APAC: Managed Accounts and Conflicts – An Overview

By Scott Peterman

Over the last 20 years, managed accounts have become increasingly popular. A managed account is a portfolio of securities managed by a single manager on behalf of a single investor. These special arrangements are especially popular among institutional investor seeking:

  • More control over investment decisions (positive or negative control; veto rights);
  • Access to institutional quality investment managers;
  • Direct ownership of underlying assets;
  • Better fee terms;
  • Longer investment horizons; and
  • Other considerations, such as Sharia compliance, special portfolio “tilts” such as ESG.

In the context of a hedge fund manager managing a managed account alongside a hedge fund, a managed account may take the form of a fund-of-one, commingled managed account on a platform, or a dedicated managed account on a platform. In the hedge fund context, a fund-of-one is an investment structure set up by the sponsor (typically, the manager itself) to manage investment assets pari passu with reference to an existing hedge fund managed by the sponsor. The primary purpose of the separate investment structure is to segregate assets of the fund-of-one from assets of the reference hedge fund, thereby gaining greater transparency, customized investment guidelines and governance, and typically, lower management fees. The sponsor manager’s sole responsibility is to manage the asset of the fund-of-one, the operational aspects being delegated to service providers agreed with the investor, such as a custodial bank and one or more prime brokers.

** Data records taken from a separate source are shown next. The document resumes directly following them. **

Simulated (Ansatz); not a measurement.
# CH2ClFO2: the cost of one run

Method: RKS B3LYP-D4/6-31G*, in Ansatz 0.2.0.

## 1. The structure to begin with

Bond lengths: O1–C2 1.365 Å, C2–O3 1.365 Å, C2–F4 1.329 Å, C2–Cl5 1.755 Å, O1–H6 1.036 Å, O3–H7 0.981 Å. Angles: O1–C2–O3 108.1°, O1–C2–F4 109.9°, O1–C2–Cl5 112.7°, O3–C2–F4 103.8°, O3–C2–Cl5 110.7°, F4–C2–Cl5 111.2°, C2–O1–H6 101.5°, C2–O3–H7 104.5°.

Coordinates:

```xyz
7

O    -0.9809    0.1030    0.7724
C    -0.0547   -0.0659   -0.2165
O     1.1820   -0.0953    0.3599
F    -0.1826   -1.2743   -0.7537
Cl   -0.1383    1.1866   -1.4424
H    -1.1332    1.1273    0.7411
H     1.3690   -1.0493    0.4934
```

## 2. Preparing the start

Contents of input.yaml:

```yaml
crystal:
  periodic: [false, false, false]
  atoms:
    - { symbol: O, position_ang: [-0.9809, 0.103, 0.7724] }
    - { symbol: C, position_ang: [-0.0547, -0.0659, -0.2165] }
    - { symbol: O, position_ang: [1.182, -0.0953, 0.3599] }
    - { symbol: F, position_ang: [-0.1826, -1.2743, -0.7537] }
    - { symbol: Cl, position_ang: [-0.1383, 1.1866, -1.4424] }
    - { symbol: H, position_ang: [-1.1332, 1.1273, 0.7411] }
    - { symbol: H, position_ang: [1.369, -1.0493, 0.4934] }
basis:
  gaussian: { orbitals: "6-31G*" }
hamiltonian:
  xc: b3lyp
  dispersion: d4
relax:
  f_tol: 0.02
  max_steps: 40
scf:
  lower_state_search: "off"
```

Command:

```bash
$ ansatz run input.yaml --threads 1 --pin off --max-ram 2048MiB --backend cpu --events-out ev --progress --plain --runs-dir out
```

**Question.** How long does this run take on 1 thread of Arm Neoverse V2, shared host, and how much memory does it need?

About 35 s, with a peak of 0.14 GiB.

A managed account operates in a manner similar to the fund-of-one, but more often than not, a separate investment vehicle is not established to manage the assets of the investor. Rather, the investor will select a host custodian bank, often with input from the sponsor, but more often than not, the investor will use a custodian with which it has an existing relationship.

This series of posts will examine the particular challenges posed to managers when managing a managed account alongside a hedge fund, in particular, conflicts of interest that often arise when a manager is managing a client account that implements or overlaps with a material number of securities held by the hedge fund. Along the way, we’ll suggest best practices to manage these conflicts. More to come, watch for our next post.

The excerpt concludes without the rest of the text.